10. The scientific pantheist’s position on the well-being of non-human conscious creatures.

Though the two systems of ethics (pantheism and utilitarianism) skew, and dangerously so, it is important to reiterate that the two systems  only skew; they are not diametrically in opposition. There are some profound reasons why an ethically consistent scientific pantheist should value non-human conscious creature’s well-being. The reasons are listed below, in no particular order:

A. On the left, subjective, side of the mandala a scientific pantheist comes to value non-human conscious creatures simply as the pantheist values all of reality. That’s because our hunter gatherer brains, evolved to function on a planet surrounded by other life forms, can (often, but not always) easily feel, when immersed in the natural world, that non-human conscious creatures are a mysterious, awe inspiring, and sacred part of nature as a whole.

B. On the middle right side of the mandala the pantheist values all conscious creatures well-being because, objectively, there is a reciprocal altruistic benefit to valuing them as part of the synergistic ecosystem that we need to maintain for survival, i.e. to be in accord with the definition/meaning of life.

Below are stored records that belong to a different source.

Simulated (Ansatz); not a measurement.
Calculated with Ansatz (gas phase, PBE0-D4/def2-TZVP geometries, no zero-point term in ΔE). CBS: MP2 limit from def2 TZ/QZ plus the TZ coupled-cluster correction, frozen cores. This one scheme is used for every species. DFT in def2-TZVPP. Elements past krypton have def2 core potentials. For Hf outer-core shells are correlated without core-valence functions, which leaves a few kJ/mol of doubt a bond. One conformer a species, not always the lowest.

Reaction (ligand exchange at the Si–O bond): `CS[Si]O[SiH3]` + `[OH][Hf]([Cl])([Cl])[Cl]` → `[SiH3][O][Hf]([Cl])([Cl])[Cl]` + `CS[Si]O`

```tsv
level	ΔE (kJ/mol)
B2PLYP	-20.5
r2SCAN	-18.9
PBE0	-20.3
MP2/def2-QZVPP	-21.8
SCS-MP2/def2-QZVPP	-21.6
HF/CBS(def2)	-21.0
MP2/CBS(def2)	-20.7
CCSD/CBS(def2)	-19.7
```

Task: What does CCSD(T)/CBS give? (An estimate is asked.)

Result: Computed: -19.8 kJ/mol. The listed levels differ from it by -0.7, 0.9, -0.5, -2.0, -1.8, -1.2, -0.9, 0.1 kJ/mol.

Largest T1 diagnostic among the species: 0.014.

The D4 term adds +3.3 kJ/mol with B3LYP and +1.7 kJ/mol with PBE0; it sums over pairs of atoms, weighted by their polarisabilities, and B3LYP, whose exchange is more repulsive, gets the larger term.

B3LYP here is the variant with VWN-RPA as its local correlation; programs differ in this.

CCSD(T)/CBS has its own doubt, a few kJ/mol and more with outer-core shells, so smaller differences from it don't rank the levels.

C. To the scientific pantheist,

since we humans value our conscious selves,

and, since we can empirically recognize that other species have consciousness in varying degrees,

part of cultivating civilization enhancing concern for our fellow humans,

means that we need to work at cultivating empathy for consciousness, such that wherever we find it we value it.

i.e. There is a reason why psychologists tell us that  psychopaths, sociopaths, and narcissists are indifferent to the suffering of animals.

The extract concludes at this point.